AFTER exhorting people to “watch and pray” and to engage in “communal action” to get to the truth of recent allegations of what they call as “scandalous and shady government deals that offend the common good and serve only personal, family and group interests,” the country’s Catholic bishops stopped short, as they did in 2005, of calling for the resignation of Gloria Macapagal-Arroyo.
Instead, the Catholic Bishops’ Conference of the Philippines (CBCP), in a pastoral statement released yesterday, urged Arroyo to take the lead in combating corruption, whose continuing culture “from the top to the bottom of our social and political ladder” it strongly condemned. The bishops’ position somehow echoed the sentiments of former socioeconomic planning secretary Romulo Neri during a Malacañang press conference last week trusting her to lead the whole reform process in government.
The call expectedly elicited sharp criticisms of being “absurd” and “weak” from lawmakers, civil-society organizations, business, religious, and youth groups demanding that Arroyo resign amid revelations in the Senate inquiry implicating her and the First Gentleman in the allegedly anomalous $329-million national broadband network (NBN) project awarded to the Chinese firm, ZTE Corporation.
It, however, drew a welcome sigh of relief from Malacañang. Press Secretary Ignacio Bunye immediately issued a statement thanking the CBCP for “not succumbing to the propaganda of rabid oppositionists who are bent on overturning the gains of our strong economy.”
Nonetheless, the CBCP also called on the Arroyo government to abolish Executive Order 464 so that those “who might have knowledge of any corruption in branches of government, may be free to testify before the appropriate investigating bodies.”
In recommending the abolition of EO 464, the CBCP hopes that this would allow the President’s subordinates to “reveal any corrupt acts, particularly about the ZTE-NBN deal, without being obstructed in their testimony no matter who is involved.”

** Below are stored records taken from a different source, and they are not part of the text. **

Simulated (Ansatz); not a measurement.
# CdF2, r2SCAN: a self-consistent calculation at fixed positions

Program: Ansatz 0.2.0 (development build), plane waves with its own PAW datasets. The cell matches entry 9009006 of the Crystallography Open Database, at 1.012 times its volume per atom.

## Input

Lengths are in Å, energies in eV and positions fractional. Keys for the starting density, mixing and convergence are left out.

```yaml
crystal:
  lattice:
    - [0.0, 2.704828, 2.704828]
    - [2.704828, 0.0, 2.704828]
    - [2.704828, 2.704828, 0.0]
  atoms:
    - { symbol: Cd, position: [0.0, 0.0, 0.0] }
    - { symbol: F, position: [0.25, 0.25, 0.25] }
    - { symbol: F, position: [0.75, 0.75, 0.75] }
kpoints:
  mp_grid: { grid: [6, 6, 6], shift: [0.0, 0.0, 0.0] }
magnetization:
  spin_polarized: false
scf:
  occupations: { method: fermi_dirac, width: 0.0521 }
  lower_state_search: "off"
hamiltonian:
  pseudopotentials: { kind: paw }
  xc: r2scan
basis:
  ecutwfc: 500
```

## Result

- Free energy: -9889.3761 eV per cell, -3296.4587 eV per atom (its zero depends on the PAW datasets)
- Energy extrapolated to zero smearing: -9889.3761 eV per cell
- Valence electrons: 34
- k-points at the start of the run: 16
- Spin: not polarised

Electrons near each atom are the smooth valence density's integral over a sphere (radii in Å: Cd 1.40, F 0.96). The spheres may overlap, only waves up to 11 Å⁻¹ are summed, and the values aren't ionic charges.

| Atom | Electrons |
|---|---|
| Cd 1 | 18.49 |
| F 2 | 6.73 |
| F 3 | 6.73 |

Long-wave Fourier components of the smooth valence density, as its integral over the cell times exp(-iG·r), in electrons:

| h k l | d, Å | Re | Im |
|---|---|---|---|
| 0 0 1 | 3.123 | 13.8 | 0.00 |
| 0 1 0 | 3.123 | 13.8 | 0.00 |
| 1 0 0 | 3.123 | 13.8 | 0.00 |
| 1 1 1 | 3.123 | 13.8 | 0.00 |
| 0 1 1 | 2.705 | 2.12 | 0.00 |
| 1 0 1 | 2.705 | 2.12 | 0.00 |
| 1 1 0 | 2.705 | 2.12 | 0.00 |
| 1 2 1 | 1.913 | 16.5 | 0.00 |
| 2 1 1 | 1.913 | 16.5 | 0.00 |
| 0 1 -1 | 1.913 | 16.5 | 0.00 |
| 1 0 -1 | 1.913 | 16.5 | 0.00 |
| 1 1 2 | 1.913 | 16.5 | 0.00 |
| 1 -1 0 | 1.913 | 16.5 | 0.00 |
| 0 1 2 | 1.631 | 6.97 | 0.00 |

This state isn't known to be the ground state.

EO 464 requires Cabinet members, police and military generals, senior national security officials, and “such other officers as may be determined by the President” to first seek her approval before appearing before any inquiry of the Senate or the House of Representatives.
Arroyo issued the order last September 2005, as two military officers appeared before the Senate Committee on National Defense which began hearings on the “Hello, Garci” scandal and allegations that the President committed fraud in the May 2004 elections.
EO 464 was immediately branded unconstitutional by lawyers’ groups. The Supreme Court declared the order partially void in April 2006, ruling that Congress may compel the appearance of executive officials before inquiries conducted in aid of legislation. It also denied the government’s appeal to reverse its decision.
Former socioeconomic planning secretary Romulo Neri, however, invoked executive privilege during the Senate hearing on the NBN scandal when asked to elaborate on his conversations with the President.
This is not the first time that the CBCP has been rapped for refusing to demand Arroyo’s resignation. In 2005, in the wake of the “Hello, Garci” scandal, the CBCP could only issue an appeal for sobriety. In 2006, it also said that impeachment was not the means for establishing the truth about allegations of electoral fraud and corruption against Arroyo. That same year, however, the CBCP also spoke out against the government’s charter-change campaign, saying that it was motivated by “self-serving interests.”
The CBCP has also responded to recent issues that hounded the Arroyo government. It asked where the restorative justice was in former President Joseph Estrada’s pardon and called for clemency to be extended to other prisoners. It also supported a Senate inquiry into allegations of cash gifts distributed by the Palace, and recommended personal reformation in response to the continuing scandals that plagued the country.
In its latest pastoral statement, the CBCP also appealed to senators and the Ombudsman to use their powers of inquiry into alleged corruption cases for the common good, and called on the media to be a positive resource of seeking truth and combating corruption.
“We are convinced that the search for truth in the midst of charges and allegations must be determined and relentless, and that the way to truth and integrity must be untrammeled, especially at the present time when questions about the moral ascendancy of the present government are being raised,” the CBCP said.
For groups like the Black and White Movement though, the CBCP has chosen to be “irrelevant.” The group said the bishops’ “diluted and muted statement has made them akin to toothless tigers, fast becoming irrelevant to the times.”
A dismayed Leah Navarro said many groups have responded to the Church’s call to seek the truth and be more vigilant. “We’ve been vigilant for a long time. Many of our groups have been vigilant for the last two and a half years. Ano pa ang gusto nila (What more do they need)?” she said on ABS-CBN’s morning show, Umagang kay Ganda, early today.
But there are others who see the bishops’ call differently. By putting itself as “the cart after the horse,” political analyst Ramon Casiple pointed out that the CBCP has sidestepped its possible moral leadership on the matter of addressing the key action of calling for Arroyo’s resignation. This, he said, sends the message that “it will only act decisively when the people themselves — on their own — acted decisively towards this end.”
Senate Majority Leader Francis Pangilinan said the bishops’ statement is a signal to the people that they should not solely rely on the Church to effect change in governance and leadership in the country. “We cannot expect the Church to solve the country’s political problems. We cannot expect the Church to spearhead political reforms. This will have to come from a new breed of political leaders together with a new breed of active citizens. For us in the political sector to expect the Church to lead in reforming our politics is to admit that we ourselves cannot lead. ”
Read the CBCP pastoral statement below:
Seeking the Truth, Restoring Integrity
Beloved People of God:
Greetings in the peace of the Lord!
Today in the midst of restlessness and confusion, we come to you as pastors, for that is our precise role. We do not come as politicians whose vocation it is to order society towards the common good. Our message contributes to the flourishing of a democracy which must not be built only on political formulae.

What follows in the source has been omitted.